Burkina Faso, Mali and Niger have a new defence alliance that was created while Ecowas was threatening to intervene militarily in Niger to help restore constitutional order. However, the question is if the alliance will have any impact on the islamist insurgency, writes Moda Dieng from Université Saint-Paul / Saint Paul University and Philippe M. Frowd from L’Université d’Ottawa/University of Ottawa.
On 16 September 2023 in Bamako, Burkina Faso, Mali and Niger established the Alliance of Sahel States, a mutual defence pact. The agreement was signed against the backdrop of an ongoing political crisis in Niger following a coup on 26 July 2023. The regional bloc, the Economic Community of West African States (Ecowas), threatened military intervention.
The leaders of the three countries signed the Liptako-Gourma charter, named after the Liptako-Gourma region, which straddles the three countries and is at the heart of security concerns in the central Sahel.
The alliance was set up to help counter possible threats of armed rebellion or external aggression. According to the member states:
any attack against the sovereignty and territorial integrity of one or more contracting parties will be considered as aggression against the other parties.

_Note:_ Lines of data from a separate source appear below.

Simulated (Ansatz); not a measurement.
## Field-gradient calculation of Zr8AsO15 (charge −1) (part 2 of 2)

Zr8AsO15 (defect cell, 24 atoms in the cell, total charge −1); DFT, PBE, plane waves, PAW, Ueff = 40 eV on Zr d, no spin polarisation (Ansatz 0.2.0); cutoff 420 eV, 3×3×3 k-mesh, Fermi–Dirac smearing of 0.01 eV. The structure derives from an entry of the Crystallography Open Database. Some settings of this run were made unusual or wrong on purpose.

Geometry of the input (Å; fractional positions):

However, the different bodies and mechanisms of the alliance have yet to be created.
The Sahel region has been facing a jihadist insurgency since the early 2000s. This situation has triggered many other conflicts in the region – war in Mali and insurgency in Burkina Faso. The member states of the military alliance have experienced military coups in recent years, leading to a deterioration of their relations with the rest of Ecowas and the international community.
They have all hosted troops from the former colonial power, France, on their soil.
The alliance was created while Ecowas was threatening to intervene militarily in Niger to help restore constitutional order following the coup d’état led by General Abdourahmane Tchiani. Its formation, however, raises a number of questions.
Our research focuses on security issues in the Sahel. In this article, we analyse the reasons for the creation of this alliance, its likely implications for regional cooperation and its chances of success.
A desire for regional solidarity
For more than a decade, the fight against insecurity in the Sahel was led by France, as the coordinator of local and international interventions. This changed with the withdrawal from Mali of the French military from Operation Barkhane in 2022 and the departure of France’s Operation Sabre from Burkina Faso in 2023.
The new pact reflects a desire to break with the way terrorism and organised crime have been combated. For example, the perceived ineffectiveness of the G5 Sahel Joint Force and Operation Barkhane contributed to Mali’s decision to seek other partners such as Russia.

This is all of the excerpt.